Graduate students from the University of British Columbia, the University of Toronto, and the University of Western Ontario will kick off the Think Tank on Sport Mega-Event Impacts, Leveraging, and Legacies by hosting a student-led Symposium. Students will present research work related to the think tank topics through presentations, panels, and discussions.The Symposium ties in with a blog-based graduate student forum to develop ideas and concepts over the weeks leading into the Think Tank. The blog is available here and any contributions are welcome:http://sportmegaevent.wordpress.com
Interested students, staff, faculty and external participants are welcome to attend the Symposium.
Time: 1 pm-7 pm, Thursday, November 10.
Location: Centre for Interactive Research on Sustainability (CIRS) Policy Lab (Room 1141A and B)
1.00 pm – Welcome by Dr. Robert VanWynsberghe & Caitlin Pentifallo
1.15 pm – The Art of Losing
Katarina Bobanovic, MA Student – School of Kinesiology – Sport Management, University of Western Ontario
Mega-Event bids have been both criticized and supported for the many benefits or problems related to the risks involved in bidding. Hosting a mega-event often has high costs and few tangible outcomes, making it difficult to understand economic development through the bidding process. What seems to go unnoticed is how the losing bids have shown evidence of being positive legacies within themselves. Bidding has become a vehicle to stimulate interest for investment and kick start development in a city/country. The Olympic effect for progress in a country is not associated with hosting the games, but rather with bidding for them. The decision to bid often requires a financial shift – in many cases, using community funds for mega-event bids. It is important to thus analyze the media framework, the public influence of beliefs and understanding related to what is actually occurring. Benefits may exist if a city is in the race to host an event, but if lost, does the city and community understand the positive outcome? A Case study will be done on the Hamilton 2010 Commonwealth games bid, the media framework, and the outcomes of the lost bid.
1.45 pm – Red tape diaries: A roundtable discussion on the barriers of mega-event research
Shawna Lawson, MA Student – School of Kinesiology, UBC
During this open dialogue, my hope is to provide a platform through which both students and professors can share their experiences conducting mega-event research. The bureaucratic guarding of these events pose unique challenges to researchers, and this discussion will facilitate reflection and collaboration in an open forum. We will discuss the multidimensionality of mega-event red tape and the impact of such barriers on conducting critical research. The forum will move beyond simply narrating the challenges of mega-event studies in an effort to provide a practical framework for navigating these systematic barriers. The Sport Mega-Event Impacts, Leveraging, and Legacies Student Symposium offers a unique platform for students and experts to reflect on the challenges of conducting mega-event research and collaborate on strategies for future work.

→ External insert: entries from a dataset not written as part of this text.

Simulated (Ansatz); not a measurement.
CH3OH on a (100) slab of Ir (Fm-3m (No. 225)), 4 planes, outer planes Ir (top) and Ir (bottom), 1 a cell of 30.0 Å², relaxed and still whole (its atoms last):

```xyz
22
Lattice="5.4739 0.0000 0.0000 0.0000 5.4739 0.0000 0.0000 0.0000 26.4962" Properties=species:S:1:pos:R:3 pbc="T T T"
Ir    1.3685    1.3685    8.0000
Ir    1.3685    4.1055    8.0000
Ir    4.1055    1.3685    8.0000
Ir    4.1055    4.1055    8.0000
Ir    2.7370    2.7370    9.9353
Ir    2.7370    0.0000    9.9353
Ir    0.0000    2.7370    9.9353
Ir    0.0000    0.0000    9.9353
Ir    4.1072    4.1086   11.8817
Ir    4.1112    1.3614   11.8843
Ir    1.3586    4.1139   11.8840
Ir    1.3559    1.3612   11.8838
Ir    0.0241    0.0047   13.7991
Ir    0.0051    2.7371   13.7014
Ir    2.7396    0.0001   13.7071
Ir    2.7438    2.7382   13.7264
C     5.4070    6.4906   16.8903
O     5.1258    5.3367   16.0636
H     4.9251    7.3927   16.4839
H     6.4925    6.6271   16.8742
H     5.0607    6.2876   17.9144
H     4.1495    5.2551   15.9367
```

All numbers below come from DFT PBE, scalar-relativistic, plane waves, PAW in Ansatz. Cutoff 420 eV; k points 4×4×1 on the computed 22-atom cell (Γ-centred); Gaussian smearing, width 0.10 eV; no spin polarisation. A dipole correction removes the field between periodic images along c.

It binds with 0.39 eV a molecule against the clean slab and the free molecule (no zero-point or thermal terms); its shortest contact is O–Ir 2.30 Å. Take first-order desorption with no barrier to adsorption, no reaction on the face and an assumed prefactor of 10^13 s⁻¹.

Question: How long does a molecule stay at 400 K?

2.15 pm – Leveraging 2nd Tier Status: London’s bid for 2013 World Skating Championships
Richelle Clark, MA Student – School of Kinesiology – Sport Management, University of Western Ontario
It is common practice for cities to acknowledge and draw upon previously hosted events in order to acquire the rights to future events. The concept of leveraging was seen in the case of London Ontario’s bid for the 2013 International Skating Union (ISU) World Figure Skating Championships. The 2009 bid recognized previous skating events as well as other national and world class events hosted in London from 2001-2011. The purpose of this study is to examine the past successes within the city of London and demonstrate how they have ultimately driven the awarding of the 2013 ISU World Figure Skating Championships. The study will also address key relationships that have impacted the bid process and will display the creative alternatives that the city had to present in order to remain competitive. Information and facts will be collected through interviews with a professional from Tourism London and if needed, a representative from Skate Canada.
2.45 pm – Coffee
3.15 pm – Leveraging sport mega-events: Physical activity for all?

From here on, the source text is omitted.